John Connolly in Dark Delicacies III: HauntingsDC: Your story, “A Haunting”, is a very poignant tale and, of the stories I have read so far, the most fitting for the subtitle of Dark Delicacies III: Haunted. I’m sure you are asked this all of the time, but being from Ireland, do you think the Irish literary tradition plays a strong role in your work? I haven’t felt it as much in your Charlie “Bird” Parker novels although Charlie IS quite the tortured character.

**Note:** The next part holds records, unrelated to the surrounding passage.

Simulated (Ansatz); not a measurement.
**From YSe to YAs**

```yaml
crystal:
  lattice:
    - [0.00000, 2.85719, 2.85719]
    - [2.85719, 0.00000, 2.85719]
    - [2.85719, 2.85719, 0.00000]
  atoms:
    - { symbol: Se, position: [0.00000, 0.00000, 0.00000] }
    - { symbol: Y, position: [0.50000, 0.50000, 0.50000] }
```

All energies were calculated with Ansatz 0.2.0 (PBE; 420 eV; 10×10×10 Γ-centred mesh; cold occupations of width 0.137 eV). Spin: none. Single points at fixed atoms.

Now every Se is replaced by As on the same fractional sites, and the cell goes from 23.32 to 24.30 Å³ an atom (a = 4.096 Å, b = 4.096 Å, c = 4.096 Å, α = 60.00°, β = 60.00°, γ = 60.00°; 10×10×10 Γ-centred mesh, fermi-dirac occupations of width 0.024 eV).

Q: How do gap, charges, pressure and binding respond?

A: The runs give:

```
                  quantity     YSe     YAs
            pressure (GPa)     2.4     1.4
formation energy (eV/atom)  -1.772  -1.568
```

JC: I’m a product of my society so in that sense I can’t escape it, but my books have always represented a reaction against that pervasive and, I felt, quite stifling Irish literary tradition. My influences are largely American and, when it comes to supernatural stories, British, although I kind of lose interest after M.R. James. I’m very old fashioned in my tastes when it comes to the supernatural. I generally read, and re-read, older ghost stories. Nevertheless, the fantasy tradition had, until the last century, played a large role in Irish literature, particularly when one looks at the great gothic novels: Maturin’s Melmoth the Wanderer, Le Fanu’s Uncle Silas, Stoker’s Dracula, and Wilde’s The Picture Of Dorian Gray. In that sense, I’m happy to be influenced by my Irish forebears.

DC: How did your story come into being? Was it influenced by a true event?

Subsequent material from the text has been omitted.